The majority of  LGBTQ people surveyed, 76%, said companies supportive of LGBTQ equality will get more of their business this year. Only 2% disagreed with that sentiment. The remainder were neutral.

It's incumbent on companies themselves to share their inclusivity with the LGBTQ community, said David Paisley, CMI's senior research director. That can be accomplished through public relations efforts and advertising. Community members are still very connected to the LGBTQ press, he added.

What's in a name?

Through the years, the LGBTQ community has gone by many names. CMI found that currently in the U.S., 30% prefer LGBTQ, followed by LGBT (28%), LGBTQ+ (13%) and queer (12%). 

Those names have evolved over the years, expanding from "gay," to "gay and lesbian," to where it now includes the transgender and queer initials. CMI used to track research for just gay men and lesbians, but it now tracks 23 identities.

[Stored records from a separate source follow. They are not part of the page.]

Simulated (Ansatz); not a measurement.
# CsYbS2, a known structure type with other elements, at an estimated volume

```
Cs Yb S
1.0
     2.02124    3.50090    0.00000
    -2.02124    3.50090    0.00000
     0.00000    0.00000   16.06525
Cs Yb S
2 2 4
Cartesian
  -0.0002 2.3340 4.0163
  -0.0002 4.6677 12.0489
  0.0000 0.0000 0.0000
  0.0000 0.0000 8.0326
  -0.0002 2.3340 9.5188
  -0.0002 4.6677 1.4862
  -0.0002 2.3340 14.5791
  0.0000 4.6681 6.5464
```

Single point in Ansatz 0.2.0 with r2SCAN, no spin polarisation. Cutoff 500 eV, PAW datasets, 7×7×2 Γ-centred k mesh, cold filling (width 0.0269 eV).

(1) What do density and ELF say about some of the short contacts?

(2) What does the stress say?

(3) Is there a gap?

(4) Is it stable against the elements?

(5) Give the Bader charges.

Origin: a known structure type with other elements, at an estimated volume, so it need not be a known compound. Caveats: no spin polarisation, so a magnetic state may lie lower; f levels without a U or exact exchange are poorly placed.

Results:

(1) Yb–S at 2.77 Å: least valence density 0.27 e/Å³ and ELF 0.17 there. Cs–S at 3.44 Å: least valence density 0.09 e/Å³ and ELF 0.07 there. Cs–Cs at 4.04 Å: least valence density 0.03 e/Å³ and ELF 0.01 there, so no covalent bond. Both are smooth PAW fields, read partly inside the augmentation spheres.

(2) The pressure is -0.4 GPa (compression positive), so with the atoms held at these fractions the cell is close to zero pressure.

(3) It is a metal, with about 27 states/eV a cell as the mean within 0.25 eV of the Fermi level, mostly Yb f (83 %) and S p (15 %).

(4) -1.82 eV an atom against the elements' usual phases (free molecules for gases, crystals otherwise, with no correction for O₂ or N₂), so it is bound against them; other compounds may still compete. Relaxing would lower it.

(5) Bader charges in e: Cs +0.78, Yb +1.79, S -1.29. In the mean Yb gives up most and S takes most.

"We are not binary," Roth said. "We are very diverse, and we have to understand that diversity within our own community."

The message to those who want to market to the community is that there are a lot of choices when it comes to its name, Paisley said, and "no matter what some consultant or [we] tell you is the right word, the majority of the LGBT population disagrees with that, which is really interesting."

Based on their popularity among those surveyed by CMI, Roth recommends using the terms LGBTQ, LGBT or LGBTQ+. He cautioned against using the term "queer," saying it is generally only used within the community. It's also a loaded term for some.

Find the right niche

A number of subgroups within the LGBTQ community feel underrepresented in marketing efforts.

In a CMI survey that asked if companies did a good job reaching out to their communities, only 5% of lesbians said they did, while 58% said they didn't and 37% were neutral. But 90% said they would be more likely to support and do business with companies that market to and support them. 

"Most of the lesbian community out there feels like you're not doing a good job, and frankly, we're not doing a good job of outreaching to the women's market, and they want you to," Paisley said. "But it's not just the lesbian market that feels that way."

Similarly, only 6% of respondents who identify as transgender/gender-expansive said they felt companies do a good job of outreach to their community, but 88% said they would be more likely to support and do business with companies that market to and support those communities.

The numbers were similar with other subsets of the LGBTQ community, including African-American, Latino and Asian-American participants.

These numbers present an opportunity to be first-in-market with any of those groups.

Paisley cited Autostraddle, a website popular with lesbian, bisexual and queer women, which was represented at CMI's conference a few months ago. He asked then if even one travel company advertised on it. 

"And they said no, even though they're the hottest lesbian website out there," Paisley said. "So you're really missing a lot of market."

Roth advised travel companies that want to reach the community to target a particular subset and to focus on groups they've already had success with. 

"If you're really strong with women travelers, then focus on the lesbian community. If you're really strong with boomers, focus on the boomer LGBTQ community," he said. "Find that affinity between what you're already successful with in your existing markets that you're attracting and interpret them for the LGBTQ market."